The Packers trailed 9-0 in the second quarter before getting into gear. Simpson carried the ball 19 times for 121 yards in this game. His long run was just 22 yards so Simpson earned his yards in short chunks.
Whitehurst threw touchdown passes to tight end Paul Coffman and running back Walter Landers and ran for a third score as the Packers won a game that featured 22 penalties between these two struggling teams.
- Kevin Willhite, October 18, 1987, vs Philadelphia. Packers 16, Eagles 10 (OT)
Of all the players on this list, Willhite may be the most obscure. You see, the former Oregon star was one of the Packers replacement players during the 1987 NFL players strike. His brother, Gerald Willhite, enjoyed a longer NFL career, playing seven seasons with the Denver Broncos.

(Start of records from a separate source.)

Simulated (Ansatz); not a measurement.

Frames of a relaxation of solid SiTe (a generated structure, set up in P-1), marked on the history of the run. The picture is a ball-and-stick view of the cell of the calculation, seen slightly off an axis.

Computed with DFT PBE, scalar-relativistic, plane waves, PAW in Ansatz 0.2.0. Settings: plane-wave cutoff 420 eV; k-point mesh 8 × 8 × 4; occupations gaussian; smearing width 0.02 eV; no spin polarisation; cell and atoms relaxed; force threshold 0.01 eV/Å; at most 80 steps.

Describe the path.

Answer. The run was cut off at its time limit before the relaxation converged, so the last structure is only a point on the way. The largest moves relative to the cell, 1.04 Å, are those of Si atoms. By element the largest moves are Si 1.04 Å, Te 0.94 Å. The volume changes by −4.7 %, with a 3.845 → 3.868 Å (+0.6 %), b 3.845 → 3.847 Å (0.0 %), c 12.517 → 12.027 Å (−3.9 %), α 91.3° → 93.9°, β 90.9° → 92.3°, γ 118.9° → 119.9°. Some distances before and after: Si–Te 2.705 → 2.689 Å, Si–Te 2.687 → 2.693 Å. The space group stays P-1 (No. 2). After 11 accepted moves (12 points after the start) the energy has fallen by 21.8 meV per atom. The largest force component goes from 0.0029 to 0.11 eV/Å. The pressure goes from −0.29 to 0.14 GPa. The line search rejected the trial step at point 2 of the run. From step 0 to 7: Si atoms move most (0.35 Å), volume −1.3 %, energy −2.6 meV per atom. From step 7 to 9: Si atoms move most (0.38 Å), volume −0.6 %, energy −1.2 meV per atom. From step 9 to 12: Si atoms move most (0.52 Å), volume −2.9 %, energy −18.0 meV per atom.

Kevin Willhite was in training camp for the Packers in 1987 but was released. He then played for Forrest Gregg’s team during the strike and did well, gaining 251 yards on 53 carries in the three replacement games. His best performance came in the Packers 16-10 overtime win over the Eagles in the final game before the strike ended and the regular players returned.
Willhite gained exactly 100 yards on 16 carries while catching two passes for 13 more yards. The Packers went 2-1 in the three replacement games and finished the 1987 season 5-8-1.
Willhite played well when called upon but never returned to the NFL again.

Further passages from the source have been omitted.